I am trying to combine the values of different columns in a single data frame's row into a string, separated by a comma, so that I can create a custom SQL insert string to be executed on a MySQL database. I have 67 different columns, and I am trying to prevent writing code that addresses each column's name individually, mainly to maximize reusability of the code for different size dataframes. I could potentially have anywhere from 1 to 2000 rows to iterate through, with each row having an INSERT query.

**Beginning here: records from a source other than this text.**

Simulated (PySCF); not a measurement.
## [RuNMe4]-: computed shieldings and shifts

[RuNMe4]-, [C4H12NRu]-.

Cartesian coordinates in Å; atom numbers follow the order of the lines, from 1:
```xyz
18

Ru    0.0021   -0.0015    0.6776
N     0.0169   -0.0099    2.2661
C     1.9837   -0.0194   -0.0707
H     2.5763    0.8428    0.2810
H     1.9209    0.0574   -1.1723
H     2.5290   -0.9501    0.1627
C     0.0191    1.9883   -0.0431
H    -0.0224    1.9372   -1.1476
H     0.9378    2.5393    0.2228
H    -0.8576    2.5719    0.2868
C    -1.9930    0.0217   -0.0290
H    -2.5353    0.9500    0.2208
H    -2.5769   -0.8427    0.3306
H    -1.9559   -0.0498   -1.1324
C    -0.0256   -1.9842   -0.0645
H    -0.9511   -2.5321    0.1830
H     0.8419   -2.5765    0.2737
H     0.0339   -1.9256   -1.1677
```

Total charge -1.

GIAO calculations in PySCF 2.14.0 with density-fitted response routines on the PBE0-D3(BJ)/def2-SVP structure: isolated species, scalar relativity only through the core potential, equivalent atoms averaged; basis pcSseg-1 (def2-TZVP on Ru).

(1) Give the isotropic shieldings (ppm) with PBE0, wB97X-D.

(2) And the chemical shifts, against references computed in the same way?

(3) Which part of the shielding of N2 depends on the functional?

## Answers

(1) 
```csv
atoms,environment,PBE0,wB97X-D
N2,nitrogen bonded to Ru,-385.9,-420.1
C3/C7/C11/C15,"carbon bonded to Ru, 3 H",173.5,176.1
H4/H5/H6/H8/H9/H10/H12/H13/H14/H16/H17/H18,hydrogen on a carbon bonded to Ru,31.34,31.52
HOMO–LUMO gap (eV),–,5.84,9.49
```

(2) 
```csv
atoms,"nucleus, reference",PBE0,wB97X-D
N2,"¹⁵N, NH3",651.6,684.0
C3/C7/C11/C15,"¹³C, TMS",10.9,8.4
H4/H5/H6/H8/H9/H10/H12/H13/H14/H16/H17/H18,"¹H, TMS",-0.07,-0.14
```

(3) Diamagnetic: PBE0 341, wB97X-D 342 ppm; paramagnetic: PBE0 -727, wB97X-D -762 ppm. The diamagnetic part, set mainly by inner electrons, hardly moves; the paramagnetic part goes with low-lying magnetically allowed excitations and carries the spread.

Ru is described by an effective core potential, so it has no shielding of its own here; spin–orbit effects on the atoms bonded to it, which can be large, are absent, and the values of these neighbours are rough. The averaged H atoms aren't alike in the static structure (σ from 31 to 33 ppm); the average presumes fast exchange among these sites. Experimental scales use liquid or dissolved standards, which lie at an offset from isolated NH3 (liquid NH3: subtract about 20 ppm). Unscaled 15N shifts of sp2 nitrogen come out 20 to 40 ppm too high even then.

For example, if my DataFrame includes the following:
RecDate WindDir WindSpeed OutdoorTemperature OutdoorHumidity
20160321 121 3 67.5 43.8
20160322 87 5 73.1 53.2
20160323 90 2 71.1 51.7
20160324 103 7 68.3 47.0
I am wanting to create a string for each row in the dataframe: INSERT INTO tablename VALUES (20160321, 121, 3, 67.5, 43.8) INSERT INTO tablename VALUES (20160322, 87, 5, 73.1, 53.2) INSERT INTO tablename VALUES (20160323, 90, 2, 71.1, 51.7) INSERT INTO tablename VALUES (20160324, 103, 7, 68.3, 47.0)
I have considered using the dataframe's to_sql() function, but was not able to get the code to work with my database structure.
So, my goal was to iterrate through each row, and manually creating the string in the parentheses, separated by a comma:
for index, row in df.iterrows():
print('INSERT INTO tablename VALUES (%s, %s, %s, %s, %s)' % (row['RecDate'], row['WindDir'], row['WindSpeed'], row['OutdoorTemperature'], row['OutdoorHumidity']))
To make my code "pythonic" and not as rigid, I tried to iterrate through each row, adding a comma between each column index:
for index, row in df.iterrows():
string = ''
for x in range(len(row)):
string += '%s, ' % row[x]
print('INSERT INTO tablename VALUES (%s)' % string)
I am routinely getting index errors and out of bound errors with the above code, and am not really sure what the correct route to go is. I'd appreciate an inspection of my code and thought process, and any recommendations on how I can improve the code. My goal is to be as efficient as possible, minimize the amount of code I have to write (especially when there's 67 columns!), but still make the code flexible for various uses, especially if the number of columns were to ever change.
Thank you!